/kenning

Primary LanguagePythonApache License 2.0Apache-2.0

Kenning

Copyright (c) 2020-2024 Antmicro

Kenning

Kenning is a framework for creating deployment flows and runtimes for Deep Neural Network applications on various target hardware.

Kenning documentation | Core API | kenning.ai | Tutorials

Contents:

Introduction

Kenning aims towards providing modular execution blocks for:

  • dataset management,
  • model training,
  • model optimization and compilation for a given target hardware,
  • running models using efficient runtimes on target device,
  • model evaluation and performance reports.
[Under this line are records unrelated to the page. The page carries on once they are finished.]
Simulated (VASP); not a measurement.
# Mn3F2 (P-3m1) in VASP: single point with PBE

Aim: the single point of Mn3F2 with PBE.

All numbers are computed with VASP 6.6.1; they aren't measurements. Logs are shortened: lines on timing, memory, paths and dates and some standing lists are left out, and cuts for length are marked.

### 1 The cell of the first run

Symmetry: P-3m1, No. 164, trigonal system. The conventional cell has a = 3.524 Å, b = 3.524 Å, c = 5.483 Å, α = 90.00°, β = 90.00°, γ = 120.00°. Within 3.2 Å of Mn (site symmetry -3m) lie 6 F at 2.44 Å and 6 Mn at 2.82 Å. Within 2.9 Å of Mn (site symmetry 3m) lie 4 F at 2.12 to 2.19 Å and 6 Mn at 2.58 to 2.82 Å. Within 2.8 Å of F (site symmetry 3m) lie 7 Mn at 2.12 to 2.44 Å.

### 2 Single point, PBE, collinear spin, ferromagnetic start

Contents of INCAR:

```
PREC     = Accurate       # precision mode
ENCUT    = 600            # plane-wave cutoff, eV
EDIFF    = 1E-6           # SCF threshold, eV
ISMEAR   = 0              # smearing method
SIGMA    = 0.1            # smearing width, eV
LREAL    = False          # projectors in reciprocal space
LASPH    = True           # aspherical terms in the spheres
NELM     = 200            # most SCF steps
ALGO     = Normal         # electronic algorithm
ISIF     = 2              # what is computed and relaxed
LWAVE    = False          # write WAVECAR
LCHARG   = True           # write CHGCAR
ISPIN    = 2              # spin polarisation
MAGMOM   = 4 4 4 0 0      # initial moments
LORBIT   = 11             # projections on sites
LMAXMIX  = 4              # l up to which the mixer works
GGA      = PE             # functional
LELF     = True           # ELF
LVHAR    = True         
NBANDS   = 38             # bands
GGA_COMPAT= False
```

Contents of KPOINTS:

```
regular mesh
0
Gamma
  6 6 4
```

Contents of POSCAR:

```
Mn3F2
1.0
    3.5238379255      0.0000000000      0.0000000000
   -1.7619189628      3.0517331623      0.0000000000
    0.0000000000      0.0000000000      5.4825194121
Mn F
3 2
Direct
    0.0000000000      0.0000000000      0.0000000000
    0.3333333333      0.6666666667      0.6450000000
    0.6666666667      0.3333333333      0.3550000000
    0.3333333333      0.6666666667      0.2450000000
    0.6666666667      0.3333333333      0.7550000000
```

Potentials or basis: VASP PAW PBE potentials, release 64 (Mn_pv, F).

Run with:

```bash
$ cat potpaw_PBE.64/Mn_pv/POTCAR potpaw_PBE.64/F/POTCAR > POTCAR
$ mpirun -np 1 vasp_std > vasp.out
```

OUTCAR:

These can be used seamlessly regardless of underlying frameworks for the above-mentioned steps.

Kenning's aim is not to bring yet another training or compilation framework for deep learning models - there are lots of mature and versatile frameworks that support certain models, training routines, optimization techniques, hardware platforms and other components crucial to the deployment flow. Still, there is no framework that would support all of the models or target hardware devices - especially the support matrix between compilation frameworks and target hardware is extremely sparse. This means that any change in the application, especially in hardware, may end up in a necessity to change the entirety or a significant part of the application flow.

Kenning addresses this issue by providing a unified API that focuses on deployment tasks rather than their implementation - the developer decides which implementation should be used for each task, and with Kenning, it is possible to do in a seamless way. This way, switching to another target platform results, in most cases, in a very small change in the code, instead of reimplementing larger parts of a project. This is how Kenning can get the most out of the existing Deep Neural Network training and compilation frameworks.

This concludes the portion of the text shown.